(a) since, distance of a point P(a,b,c) from y − axis $=\sqrt{{\mathrm{a}}^2+{\mathrm{z}}^2}$  so , here distance of point P(−3,−1,6) from$\mathrm{y}-\mathrm{axis}=\sqrt{(-3{)}^2+(6{)}^2}$ 

$=\sqrt{9+36}=\sqrt{45}=3\sqrt{5}\text{ units }$

(b) given point is P(−3,−1,6) If we draw a perpendicular from the point P(−3,−1,6) on xz−plane then the foot of the perpendicular is (−3,0,6)

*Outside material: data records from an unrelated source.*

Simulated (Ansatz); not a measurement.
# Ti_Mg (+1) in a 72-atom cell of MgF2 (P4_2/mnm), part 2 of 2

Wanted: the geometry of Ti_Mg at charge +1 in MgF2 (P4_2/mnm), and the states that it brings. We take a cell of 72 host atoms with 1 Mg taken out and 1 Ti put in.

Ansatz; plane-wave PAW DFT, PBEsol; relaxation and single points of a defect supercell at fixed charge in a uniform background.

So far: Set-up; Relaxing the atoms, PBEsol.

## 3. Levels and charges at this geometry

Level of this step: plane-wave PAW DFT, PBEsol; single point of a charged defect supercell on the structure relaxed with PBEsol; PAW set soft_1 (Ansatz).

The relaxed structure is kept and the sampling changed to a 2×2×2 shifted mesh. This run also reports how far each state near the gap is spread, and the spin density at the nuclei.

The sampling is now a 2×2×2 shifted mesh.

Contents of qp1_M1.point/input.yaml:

Now the distance of the point P(−3,−1,6) from the xz−plane is the distance between the ponts P(−3,−1,6) and (−3,0,6) and that $\sqrt{(-3+3{)}^2+(-1-0{)}^2+(6-6{)}^2}=\sqrt{0+1+0}=1\text{ unit }$

(c) If a point has coordinates (x,y,z) , then the image of this point in the XY−plane is given by (x,y,−z) so, here Image of P(−3,−1,6) with respect to XY−plane is given by (−3,−1,−6) (d) The x−coordinate, y−coordinate and z−coordinate of point (−3,−1,6) are negative negative and positive respectively.

Therefore this point lies in octant III